Skip to content

Sampling Stats

Warning

This library is under development, none of the presented solutions are available for download.

This module allows calculating parameters for simple and stratified sampling based on the volumes of the sampling units.


Class Parameters

SamplingStats(volume_df)
Parameters Description
volume_df The dataframe containing volume data for each sampling unit.

Class Functions

functions e parameters
  SamplingStats.simple(total_area, plot_id, plot_area,
                       volume, error_lim=10, conf=95)#(1)!
  SamplingStats.stratified(total_area, stratum_id, stratum_area,
                           plot_id, plot_area, volume, error_lim=10, conf=95)#(2)!
  SamplingStats.stratified_anova()

  1. total_area = Name of the column containing the total area value in square meters of the assessed forest stand.
    plot_id = Name of the column containing the unique identifier of the plot/sample unit.
    plot_area = Name of the column containing the area in square meters of the plot/sample unit.
    volume = Name of the column containing the volume values in cubic meters for each plot/sample unit.
    error_lim = (Optional) Numeric value or name of the column containing the acceptable error limit as a percentage.
    conf = (Optional) Numeric value or name of the column representing the confidence level (e.g., 95%) to be used in statistical calculations.

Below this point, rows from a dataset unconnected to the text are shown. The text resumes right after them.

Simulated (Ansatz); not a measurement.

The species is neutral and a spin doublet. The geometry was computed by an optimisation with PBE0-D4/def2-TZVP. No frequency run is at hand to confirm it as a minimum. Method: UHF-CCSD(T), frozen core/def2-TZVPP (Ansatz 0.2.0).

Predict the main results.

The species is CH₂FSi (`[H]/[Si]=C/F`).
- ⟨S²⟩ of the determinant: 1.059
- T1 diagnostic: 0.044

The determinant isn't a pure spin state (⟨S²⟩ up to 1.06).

  2. total_area = Name of the column containing the total area value in square meters of the assessed forest stand.
    stratum_id = Name of the column containing the unique identifier of the stratum.
    plot_id = Name of the column containing the unique identifier of the plot/sample unit.
    plot_area = Name of the column containing the area in square meters of the plot/sample unit.
    volume = Name of the column containing the volume values in cubic meters for each plot/sample unit.
    error_lim = (Optional) Numeric value or name of the column containing the acceptable error limit as a percentage.
    conf = (Optional) Numeric value or name of the column representing the confidence level (e.g., 95%) to be used in statistical calculations.

Parameters Description
.simple() Returns a DataFrame containing statistical parameters and sample sufficiency for simple random sampling.
.stratified() Returns a DataFrame containing statistical parameters and sample sufficiency for stratified sampling.
.stratified_anova() Returns a DataFrame containing analysis of variance (ANOVA) for the stratification performed using the .stratified() method.

Simple Sampling

Usage Example

Consider the adaptation of the example used by Sanquetta et al. (2014) to illustrate the calculation of statistics for the simple random sampling process.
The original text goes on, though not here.